The national interest

Published: October 10, 2011
The writer is distinguished professor of economics at Beaconhouse National University in Lahore

The writer is distinguished professor of economics at Beaconhouse National University in Lahore

The Resolution of the All Parties Conference (APC) on September 29, gave a pre-eminent position in governance to ‘national interest’. The APC resolution stipulates that “national interests are supreme and shall guide Pakistan’s policy and response to all challenges at all times”. It may be useful to examine the concept of national interest to enable greater clarity in the premise of government decision-making.

In Pakistan’s history, strategic decisions have occasionally been taken by invoking the ‘national interest’. These decisions have often had disastrous consequences — in the form of military takeovers — but sometimes positive ones too. In 1970-71 the military used force against the people of East Pakistan, the majority of Pakistan’s citizens who were demanding their democratic rights: a selective genocide was conducted by the state against its own people, presumably for ‘national interest’. This undermined the moral and political basis of a united Pakistan and led to the emergence of an independent Bangladesh.

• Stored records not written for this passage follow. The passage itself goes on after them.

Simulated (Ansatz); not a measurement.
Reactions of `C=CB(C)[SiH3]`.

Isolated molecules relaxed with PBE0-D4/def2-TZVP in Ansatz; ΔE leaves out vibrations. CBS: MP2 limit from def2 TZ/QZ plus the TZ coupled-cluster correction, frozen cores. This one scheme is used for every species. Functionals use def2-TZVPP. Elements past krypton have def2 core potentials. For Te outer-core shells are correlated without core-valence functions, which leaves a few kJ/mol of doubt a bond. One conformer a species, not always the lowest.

Similarly, the decision to nurture armed militant groups in Pakistan to conduct ‘jihad’ against Soviet forces in Afghanistan was taken in the ‘national interest’, which has laid the basis for violent extremism that has lacerated the fabric of society, polity and economy. Finally, the strategy of linking with some Taliban groups while opposing others (during the last decade) was to undermine not only Pakistan’s credibility in the comity of nations but was to erode state sovereignty within its geographic domain. By contrast, one of the few examples of a government decision taken in the ‘national interest’ with a positive effect on the welfare of the people, was the restoration of the judiciary in March 2009, but significantly this was done under popular pressure.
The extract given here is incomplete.